Powered on Stark to test a boot stick, and figured I’d let the system go update itself. Went downstairs to wash out my coffee cup, and coming back, the line of sight from down the hall to where I left it on my desk reminds me of one of the things I don’t miss about the old Latitude: the screen!
Stark was from a transient era. One in which more consumer oriented laptops began to adapt Intel’s concept of an “Ultrabook” and more business oriented laptops refused to give up their ports until you pry’em from their cold dead motherboards. But almost universally, they all agreed on having a shitty screen compared to basically everything else in computing at the time.
As such, while the laptop served me very well it wasn’t without compromises. The typical 1366×768 pixel screen was basically trash, but it did support external displays and that’s how I tended to use Stark. Onboard was a VGA port (ha!) and the size (mini)HDMI port that nothing else really adapted, but as it got older docking stations able to drive a pair of DisplayPort/HDMI outputs were cheaper than having one shipped off eBay, and the Intel chips back then maxed out at three display pipelines anyway. Ditto irksome things like having an eSATA at the price of a super speed port, having to dedicated a USB port to a Bluetooth dongle, and needing a fanny-pack type battery to get runtime that wasn’t a joke, and weighing almost a kilogram more than I wanted to lug around every day.
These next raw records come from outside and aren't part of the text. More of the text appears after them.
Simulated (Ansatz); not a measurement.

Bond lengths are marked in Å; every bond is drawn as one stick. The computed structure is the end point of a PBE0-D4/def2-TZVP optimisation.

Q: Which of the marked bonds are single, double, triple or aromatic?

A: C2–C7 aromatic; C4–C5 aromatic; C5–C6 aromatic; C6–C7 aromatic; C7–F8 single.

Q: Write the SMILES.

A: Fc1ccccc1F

But the machine also had its upsides. Like a TPM for encryption, a modular slot that could be fitted with an OEM optical drive or a replacement fitting for a second 2.5″ SATA, and a Core i5 that actually served well up until the rise of Electron applications like Teams and Slack. It also helped that I had enough Latitude D/E series compatible chargers around to never worry, except when working away from an outlet.
All in all, Stark has the unique position of being a computer that managed to not piss me off more often than not. That’s not something many computers can say. So, I think Stark was a successful machine, even if it’s going to stay retired, lol.